Arts & Science faculty members honoured with Early Career Teaching Awards

April 24, 2023 by Chris Sasaki & Cynthia Macdonald - A&S News

Two Arts & Science faculty members — Alexandra Bolintineanu and Uahikea Maile — are among this year’s recipients of the University of Toronto’s Early Career Teaching Awards.

The award recognizes faculty members who are effective teachers and demonstrate an exceptional commitment to student learning, pedagogical engagement, and teaching innovation.

"Professors Bolintineanu and Maile share a deep commitment to their students’ academic experiences,” said Melanie Woodin, dean of the Faculty of Arts & Science. “Their dedication to teaching will continue to inspire generations of students throughout their careers. On behalf of the Faculty, congratulations to them both on this honour.”  

Award recipients from across the University of Toronto will be honoured at the annual Excellence in Teaching reception, held in the fall.

Alexandra Bolintineanu
Assistant Professor, Teaching Stream, Centre for Medieval Studies and Woodsworth College

Headshot of Alexandra Bolintineanu

Alexandra Bolintineanu’s approach to teaching is reflected in the use of an “illegal typewriter” in her Introduction to Digital Humanities course. The typewriter belonged to her parents, and in then-communist Romania such devices had to be registered and “fingerprinted” so that any typed documents could be traced back to the machine and its owners.

Her parents defied authorities and didn’t register it, she says, “because they saw the ability to freely write and disseminate one’s thoughts as a technology of survival.”

“Touch things and wonder,” says Bolintineanu about her teaching philosophy. “Make things. Learn in community. Encapsulated in the typewriter encounter, these practices encompass what teaching means to me. It means inspiring wonder and critical thought through close, experiential engagement with artifacts of human culture, from literary texts to the books that hold them.”

Bolintineanu received the award for this approach and for her many significant contributions to teaching, including creating and coordinating Woodsworth College’s minor program in digital humanities, for which she designed the curriculum and designed and taught the first nine new courses.

an old manual typewriter
In Alexandra Bolintineanu’s class, students use an “illegal typewriter” that belonged to Bolintineanu’s parents in then-communist Romania.

Program courses combine research and critical analysis with experiential learning, as students visit rare book collections and museums, and work hands-on with text encoding, digital mapping, data visualization, augmented and virtual reality and 3D printing. In her courses, students learn to create digital exhibits and maps, turn medieval riddles into video games, and build digital archives of the lives of banned and endangered books.

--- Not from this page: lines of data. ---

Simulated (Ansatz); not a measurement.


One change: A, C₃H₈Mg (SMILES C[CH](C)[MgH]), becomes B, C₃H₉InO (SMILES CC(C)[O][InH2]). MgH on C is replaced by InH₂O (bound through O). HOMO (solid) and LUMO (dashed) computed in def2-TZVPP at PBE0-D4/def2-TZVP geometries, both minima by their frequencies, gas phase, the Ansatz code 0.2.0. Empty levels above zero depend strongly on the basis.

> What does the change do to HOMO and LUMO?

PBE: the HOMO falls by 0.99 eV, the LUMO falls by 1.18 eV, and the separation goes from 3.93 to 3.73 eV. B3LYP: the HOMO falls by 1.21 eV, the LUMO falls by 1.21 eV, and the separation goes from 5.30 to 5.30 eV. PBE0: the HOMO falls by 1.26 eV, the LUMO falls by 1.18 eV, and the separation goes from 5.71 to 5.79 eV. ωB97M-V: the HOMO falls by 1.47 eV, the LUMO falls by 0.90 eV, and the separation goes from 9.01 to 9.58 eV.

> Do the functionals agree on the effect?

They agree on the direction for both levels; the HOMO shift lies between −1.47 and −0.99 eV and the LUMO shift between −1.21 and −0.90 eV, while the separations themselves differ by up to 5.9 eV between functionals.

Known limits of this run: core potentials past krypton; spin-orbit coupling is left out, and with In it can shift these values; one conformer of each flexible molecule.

“It’s a lovely culmination of these past years of tenacious hard work,” says Bolintineanu. “Most of all, it made me feel happy and grateful to all the magnificent teachers who shaped me, the brilliant colleagues who teach and support me, and most of all, to my awesome and amazing students whom it is my privilege to teach and from whom it is my privilege to learn.”

Bolintineanu adds this award to a list of honours that includes the Canadian Society for Digital Humanities Outstanding Early Career Award (2019) and the Centers and Regional Associations (CARA) Teaching Prize of the Medieval Academy of America (2023).

Uahikea Maile
Assistant Professor, Department of Political Science

Headshot of Uahikea Maile

Uahikea Maile is a Kanaka Maoli (Native Hawaiian) scholar, organizer and practitioner from Maunawili, Oʻahu. An assistant professor in the Department of Political Science, he is an affiliate faculty member at the Centre for Indigenous Studies and the Centre for the Study of the United States at the Munk School of Global Affairs & Public Policy

Maile is also the founding director of the recently established Ziibiing Lab, a research collaboratory examining Indigenous politics from global, international and transnational perspectives. They are also finishing a book on the development of settler colonial capitalism in Hawaiʻi.

Since joining the department in 2019, Maile has originated new approaches to teaching and research in Indigenous politics. Maile has developed and taught five groundbreaking courses on the subject and consequently strengthened the department’s curriculum renewal.

His teaching philosophy draws on the interconnected Kanaka Maoli principles of kuleana (responsibility) and kūlana (positionality) to account for political and ethical responsibilities to place, people and power. Maile has fostered an engaged community of Indigenous scholars and students, both on and off campus. In Ziibiing Lab, he is cultivating an alternative learning environment for faculty, students and community members, particularly through educational programming such as a “Lunch and Learn” series featuring postdoctoral fellow researchers and graduate students. 

Maile dedicates this award to his mother, Patricia Dunkin-Maile, of whom he says: "My mother homeschooled my older brother and I for eight years, almost all of them in a cramped one-bedroom apartment in Honolulu. She sacrificed a lot, and I was a handful. This award is for her — my first ever teacher — who led the way."